Is there a way to fail to compile code because it is not wrapped in a macro? For example:
struct MyStruct(i32);
fn main() {
allow! {
// this would be fine because it is inside my special `allow` macro
let my_struct = MyStruct(100);
}
// but this would fail at compile time because it is not
let my_struct = MyStruct(100);
}
I don't think that there's any way to do this currently, and there's no plausible reason why you'd do this; could you please expand why you may want to do this?
PS you could always make the structure name a macro...
PS you could always make the structure name a macro…

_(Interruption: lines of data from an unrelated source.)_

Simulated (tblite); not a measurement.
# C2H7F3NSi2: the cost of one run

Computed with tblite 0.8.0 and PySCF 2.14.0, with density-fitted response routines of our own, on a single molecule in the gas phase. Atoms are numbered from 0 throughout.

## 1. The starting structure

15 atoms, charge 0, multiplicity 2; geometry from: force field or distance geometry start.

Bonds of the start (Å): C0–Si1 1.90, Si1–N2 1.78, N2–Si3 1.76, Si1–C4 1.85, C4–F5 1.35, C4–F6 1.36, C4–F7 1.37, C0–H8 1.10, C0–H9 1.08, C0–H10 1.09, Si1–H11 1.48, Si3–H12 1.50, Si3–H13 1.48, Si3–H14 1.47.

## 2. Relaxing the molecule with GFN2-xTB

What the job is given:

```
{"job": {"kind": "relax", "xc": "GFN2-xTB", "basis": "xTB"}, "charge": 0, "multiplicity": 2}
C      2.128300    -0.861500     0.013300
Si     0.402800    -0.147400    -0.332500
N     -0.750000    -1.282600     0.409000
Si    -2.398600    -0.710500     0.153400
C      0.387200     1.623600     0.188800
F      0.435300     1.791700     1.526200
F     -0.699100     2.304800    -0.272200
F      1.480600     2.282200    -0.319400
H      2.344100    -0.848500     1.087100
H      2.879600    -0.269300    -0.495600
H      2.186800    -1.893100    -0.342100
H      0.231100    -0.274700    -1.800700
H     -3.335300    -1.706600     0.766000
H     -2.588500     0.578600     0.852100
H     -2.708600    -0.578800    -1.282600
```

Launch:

I would be doing multiple operations that all require the same constraint inside the macro, but just simplified it for the example.
there’s no plausible reason why you’d do this
I'm not so sure. Consider going across a ffi boundry that requires to you initialize something before and clean it up after. Right now, it would look something like this:
struct Guard;
impl Guard { fn new() -> Self { Guard } } // do some "before stuff" here
struct MyStruct<'a>(&'a Guard, i32);
fn main() {
let guard = Guard::new();
// the reference to guard that MyStruct owns ensures the "before stuff" was done
let my_struct = MyStruct(&guard, 100);
// impl `std::ops::drop` for `Guard` for some "after stuff"
}
But as you can see, if I could make some macro like I mentioned, it would clean this up a lot and be pretty cool :D.
Yeah that is a cool idea, but it would still require me to mark my public interface to be unsafe because it wouldn't stop users to create a MyStruct(100); outside of the fn ffi_boundary(). I like the idea though.
I made it hold a reference to the guard so trickery can't be used to pass it outside the closure (possible in safe-code with catch_unwind otherwise) and make takes the Factory by value so it can only be called once.